The same may be said respecting that famous fairy-hill in Ireland, the Brugh of the Boyne, though Mr. MacRitchie seems to regard it as having been a dwelling-place. Mr. Coffey in a most careful study appears to me to have finally settled the question.[A] He speaks of the remains as those of probably the most remarkable of the pre-Christian cemeteries of Ireland. Of the stone basins, whose nature Mr. MacRitchie regards as doubtful, he says, "There can be hardly any doubt but that they served the purpose of some rude form of sarcophagus, or of a receptacle for urns." Mr. Coffey quotes the account from the Leadhar na huidri respecting cemeteries, in which Brugh is mentioned as amongst the chief of those existing before the faith (i.e. before the introduction of Christianity). "The nobles of the Tuatha de Danann were used to bury at Brugh (i.e. the Dagda with his three sons; also Lugaidh, and Oe, and Ollam, and Ogma, and Etan the Poetess, and Corpre, the son of Etan), and Cremthain followed them, because his wife Nar was of the Tuatha Dea, and it was she solicited him that he should adopt Brugh as a burial-place for himself and his descendants, and this was the cause that they did not bury at Cruachan." Mr. Coffey also quotes O'Hartagain's poem, which seems to bear in Mr. MacRitchie's favour:—
"Behold the sidhe before your eyes:
It is manifest to you that it is a king's mansion,
Which was built by the firm Dagda;
It was a wonder, a court, a wonderful hill."
[Footnote A: Tumuli at New Grange. Trans. Roy. Irish Academy, XXX. 1.]

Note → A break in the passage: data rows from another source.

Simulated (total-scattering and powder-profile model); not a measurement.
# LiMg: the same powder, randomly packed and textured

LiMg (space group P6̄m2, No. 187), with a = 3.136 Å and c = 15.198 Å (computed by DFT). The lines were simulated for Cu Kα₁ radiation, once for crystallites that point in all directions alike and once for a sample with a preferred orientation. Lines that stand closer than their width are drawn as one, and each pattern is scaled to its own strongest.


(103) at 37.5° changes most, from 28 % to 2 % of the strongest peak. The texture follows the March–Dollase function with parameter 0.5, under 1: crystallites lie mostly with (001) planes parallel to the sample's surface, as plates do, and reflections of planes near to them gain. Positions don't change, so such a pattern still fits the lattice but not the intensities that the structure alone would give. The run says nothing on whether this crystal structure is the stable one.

But certain of the expressions in this are evidently to be taken figuratively, since Mr. Coffey states, in connection with this and other quotations, that their importance consists in that they establish the existence at a very early date of a tradition associating Brugh na Boinne, the burial-place of the kings of Tara, with the tumuli on the Boyne. The association of particular monuments with the Dagda and other divinities and heroes of Irish mythology implies that the actual persons for whom they were erected had been forgotten, the pagan traditions being probably broken by the introduction of Christianity. The mythological ancestors of the heroes and kings interred at Brugh, who probably were even contemporarily associated with the cemetery, no doubt subsequently overshadowed in tradition the actual persons interred there.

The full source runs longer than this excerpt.